Thursday, August 3, 2006


The True Tale of the Sapa fish


I saw the nurse shark. It was laying flat on the sandy bottom beneath a huge coral head. I had been snorkeling calmly back to the fiberglass lancha on the other side of the island. Before that very moment I had been placidly swimming along, noting the different fish, corals and sea cucumbers. I was travelling along the very same route I had taken going out for the first time, so I was pretty much seeing the same stuff I had already seen.

Upon seeing the nurse shark I first though that maybe it was just a really big eel, but wait, eels are definitely not that color and uh, I am pretty sure they do not have fins, Shit it's a friggin' nurse shark! All these thoughts progressed through my brain at a rapid fire pace, bam bam BAM get out of there! I quickly turned around and swam panickly, unevenly, spastically out of there and straight to Ace who was also a little panicked when I ran into him because he had seen a big fish as well (although if this were poker I am sure that my nurse shark would beat his big silver fish, if it were a hand anyway).

I told him agitatedly that I had seen a nurse shark and that it was probably a baby but it was still big and it's a SHARK and that in no way in hell was I swimming anywhere near that area and there was no way I was going to swim all the way out to sea just to avoid the nurse shark because it's the open sea! There are more sharks out there and I am not going snorkeling in water that I can't even see the bottom in.

So we hollered at the launch guy and he came to pick us up in the launch and as I clambered up into the boat I scratched my shin and it instantly started bleeding and yet I couldn't stop from going on and on about how I had SEEN A SHARK! And that is when the launch guy said, "Ah, but they don't do no harm; he just be a sapa. They no harm you unless you grab it's tail. He just waiting for lobsters or crabs to come by." and I laughed nervously, but I saw it. Sapa or no sapa.

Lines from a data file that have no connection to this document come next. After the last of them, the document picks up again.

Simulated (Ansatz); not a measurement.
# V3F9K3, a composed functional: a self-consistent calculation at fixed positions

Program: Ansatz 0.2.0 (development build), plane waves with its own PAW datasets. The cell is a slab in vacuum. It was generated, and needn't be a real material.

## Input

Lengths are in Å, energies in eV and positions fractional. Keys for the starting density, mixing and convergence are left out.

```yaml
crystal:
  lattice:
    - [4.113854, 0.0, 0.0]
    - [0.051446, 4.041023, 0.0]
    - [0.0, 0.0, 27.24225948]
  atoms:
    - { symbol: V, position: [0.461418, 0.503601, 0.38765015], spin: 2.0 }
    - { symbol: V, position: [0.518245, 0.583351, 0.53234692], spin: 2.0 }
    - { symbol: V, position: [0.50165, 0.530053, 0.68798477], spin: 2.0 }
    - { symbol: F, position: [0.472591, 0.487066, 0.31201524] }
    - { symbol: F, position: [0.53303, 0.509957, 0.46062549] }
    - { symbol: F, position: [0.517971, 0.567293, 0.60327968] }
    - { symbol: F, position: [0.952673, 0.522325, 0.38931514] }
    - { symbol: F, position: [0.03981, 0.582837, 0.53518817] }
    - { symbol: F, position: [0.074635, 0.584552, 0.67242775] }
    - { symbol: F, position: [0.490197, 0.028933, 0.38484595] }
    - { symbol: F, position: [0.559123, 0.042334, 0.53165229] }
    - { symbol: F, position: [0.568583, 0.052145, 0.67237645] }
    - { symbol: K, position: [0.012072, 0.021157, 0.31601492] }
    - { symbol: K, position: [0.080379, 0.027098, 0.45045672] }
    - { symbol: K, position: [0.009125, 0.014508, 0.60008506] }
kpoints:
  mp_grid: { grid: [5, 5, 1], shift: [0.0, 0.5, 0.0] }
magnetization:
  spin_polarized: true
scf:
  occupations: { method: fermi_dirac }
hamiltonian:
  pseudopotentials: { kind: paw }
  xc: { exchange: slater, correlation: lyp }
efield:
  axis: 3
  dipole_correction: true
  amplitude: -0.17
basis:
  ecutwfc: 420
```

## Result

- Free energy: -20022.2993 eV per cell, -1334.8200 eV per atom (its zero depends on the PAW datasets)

That didn't stop me from snorkeling the next day and almost swimming straight into three jellyfish.

3 toots:

M@rK* said...

hEy... I'm have'N a party at
My house 2marrow...u know the 8tH*
U and your boy are more tHan welcome 2 come through...
thats if itz nOt 2 wierd 4 U =P
I have some bandz and shit...
U know how We do!
Peace*

Anonymous said...

so jealous!


AmyChop

Anonymous said...

Nurse sharks are the nasty ones, aren't they? This may sound a little jaded, but when we were in the Bahamas a few years ago the resort had some captive in its lagoon. They were a little tamer (divers reguarly swam with them to clean various parts of the place), but come feeding time they were some tenacious little (or big) nippers. Glad you made it out with all your loquacious limbs.